Stills from video “I will not make any more boring art”, in which Baldessari writes that phrase repetetively |
“John Baldessari, the 79-year-old conceptualist, has spent more than four decades making laconic, ironic conceptual art-about-art, both good and bad. His style is familiar and recognizable, wry and dry: It usually incorporates a photo or grid of pictures, often black-and-white and grainy, with the vibe of a seventies issue of Artforum; text of some kind; a found object placed casually; a video or maybe a newspaper clipping or some other element taken from popular culture. The approach is hugely influential, setting the precedent for interesting artists like Cindy Sherman and David Salle. In a sense, Baldessari imagined a large circular room with a hundred entrances and exits. Thousands of artists could go through, and did. After a visit to the Metropolitan Museum of Art’s retrospective, you’ll see that Baldessari’s children have overrun Chelsea.
And that’s the problem. Even a former student like Salle admits that “at least three generations of artists” doing “dumb stuff … is largely John’s fault.” Baldessari’s interesting niche bewitched too many people, creating a hackneyed academy of smarty-pants work that addresses the same issues in the same ways, over and over, just the way Baldessari and others of his generation did 40 years ago.”
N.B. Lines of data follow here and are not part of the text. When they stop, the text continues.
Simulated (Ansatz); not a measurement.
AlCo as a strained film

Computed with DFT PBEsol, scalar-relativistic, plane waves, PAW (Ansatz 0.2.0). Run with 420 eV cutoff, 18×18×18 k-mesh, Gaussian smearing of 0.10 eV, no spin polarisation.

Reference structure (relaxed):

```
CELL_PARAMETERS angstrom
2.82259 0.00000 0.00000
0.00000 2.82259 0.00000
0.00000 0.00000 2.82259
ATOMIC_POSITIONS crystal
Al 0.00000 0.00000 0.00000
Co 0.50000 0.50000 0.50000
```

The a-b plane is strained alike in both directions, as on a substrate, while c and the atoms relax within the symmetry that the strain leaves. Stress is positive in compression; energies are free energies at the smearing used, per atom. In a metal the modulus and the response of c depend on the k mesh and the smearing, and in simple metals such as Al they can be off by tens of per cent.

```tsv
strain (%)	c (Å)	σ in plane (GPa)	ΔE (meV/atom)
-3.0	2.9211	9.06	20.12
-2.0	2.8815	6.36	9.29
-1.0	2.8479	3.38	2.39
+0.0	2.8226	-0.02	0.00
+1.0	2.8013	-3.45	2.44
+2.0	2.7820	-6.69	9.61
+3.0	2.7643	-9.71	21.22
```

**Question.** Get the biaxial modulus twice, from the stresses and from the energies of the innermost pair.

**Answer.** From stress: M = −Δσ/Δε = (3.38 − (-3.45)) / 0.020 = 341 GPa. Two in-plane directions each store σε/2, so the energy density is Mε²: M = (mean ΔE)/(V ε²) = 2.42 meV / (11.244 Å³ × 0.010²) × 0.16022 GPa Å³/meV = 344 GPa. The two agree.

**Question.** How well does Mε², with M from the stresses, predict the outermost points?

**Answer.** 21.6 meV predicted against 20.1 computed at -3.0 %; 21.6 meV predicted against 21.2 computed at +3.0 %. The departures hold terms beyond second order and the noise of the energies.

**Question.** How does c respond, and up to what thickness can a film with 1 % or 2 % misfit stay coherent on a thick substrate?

Tips for Artists Who Want to Sell, John Baldessari |
I am not a fan of conceptualist art for the most part, except for the Museum of Jurassic Technology, which is rich and loamy rather than dry and reductive (well, I lot of what I see of conceptual art is kind of sterile).
Museum of Jurassic Technology? That sounds amazing. Like A-mazing. Did you know Walkmans just got discontinued?
Something about the poster really rang true–I felt like I could just as easily come across it in Chelsea today.